COLUMBIA, 4/4/12  (Review) --  Warning, all ye on-sale wine connoisseurs.  After buying and trying two different reds from Schnuck's wine sale grocery cart, this oenophile has had enough. 

With Chardonnays and some of the drier whites, one needn't be too careful.   But with reds -- Zinfandels, Cabernets, Merlots, Shirazes, Clarets, Pinots, Syrahs, and a host of different grape mixtures, I usually look for a Napa/Sonoma or Washington State pedigree; an especially dry Norton local to Missouri; a good Aussie label; or a Spanish red like a Malbec.  I also go for smaller out-of-state wineries that make their way to Missouri.  All are common in most Columbia stores, and I'm rarely disappointed. 

When wines that fit my tastes show up on sale, I get in line with everyone else.  The bottles usually go fast.  

At Schnuck's this second time around, I spotted a 2006 Renwood Zinfandel, a $15 bottle on sale for $8 from a winery with a good reputation.   I bought it, but with a certain hesitation.  Would it be bad again?   Lightning strike twice?  Never!
 
At home, I took off the cork cover.  Uh oh -- a slight bulge and tell-tale signs of "cork bleed" -- discoloration that indicates air might have entered.  Though I should have stopped when I was ahead, I persisted. 

Out came the cork.  Sniff test.  Pungent.  Taste test.  Vinegary.  Yuck!   Wife test.   She gave me the look that said, "You have failed, my valiant spouse, once again, in your quest for the perfect on-sale vino."   

Darn!  But despite the urge, I won't take it back this time.  At Gerbes, Southside, Joe's, Top Ten, and other wine purveyors, if I have to return a bottle, no problem -- no matter the reason or circumstances. 

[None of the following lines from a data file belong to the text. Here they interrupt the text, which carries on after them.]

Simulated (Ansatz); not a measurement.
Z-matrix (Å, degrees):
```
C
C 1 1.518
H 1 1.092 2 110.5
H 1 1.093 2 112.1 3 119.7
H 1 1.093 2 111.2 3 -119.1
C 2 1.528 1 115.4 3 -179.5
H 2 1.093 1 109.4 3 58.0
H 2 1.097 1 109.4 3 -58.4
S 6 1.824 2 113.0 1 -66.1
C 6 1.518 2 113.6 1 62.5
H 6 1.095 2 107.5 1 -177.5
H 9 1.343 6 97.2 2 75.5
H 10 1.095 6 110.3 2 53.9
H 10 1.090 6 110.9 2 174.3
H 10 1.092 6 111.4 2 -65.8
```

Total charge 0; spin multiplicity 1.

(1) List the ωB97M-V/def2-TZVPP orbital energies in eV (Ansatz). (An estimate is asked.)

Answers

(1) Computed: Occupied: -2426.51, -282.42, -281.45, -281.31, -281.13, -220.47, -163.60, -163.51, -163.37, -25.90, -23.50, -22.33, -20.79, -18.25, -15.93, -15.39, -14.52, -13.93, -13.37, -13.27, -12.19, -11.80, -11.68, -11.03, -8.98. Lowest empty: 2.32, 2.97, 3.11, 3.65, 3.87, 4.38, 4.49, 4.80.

But not at Schnuck's.   They refunded my money, but not until two "customer service" clerks spent 10 minutes debating the situation.  The bottle was open, some wine was missing.   I hadn't brought the receipt.  There was some state law, they said, about taking back spirits under such dubious circumstances.  
 
I bought the bottle two days earlier and it had a distinct Schnuck's price label, I explained.   Plus, several more of the same bottles sat ready in the sales basket.  I pointed to the basket.  I offered the two clerks a sip, just to prove how bad it tasted.  They declined.   They asked how I paid for the bottle.  Debit card.  Maybe we can go through the system and check the debit card receipts, they suggested.   That sounded like it would take forever, so I asked for the store manager.  
 
They called him and we waited.  And waited.   There's a law about store managers:  Whenever they are called to resolve a customer issue, they are always on the other side of the store.   

The manager was nice and I appreciated his time, though I wondered why Schnucks doesn't empower its customer service reps to do such routine tasks.   Now, though, I remember that old saying:  Fool me once, shame on you.  Fool me twice -- the heck with it.  I'll eat the price.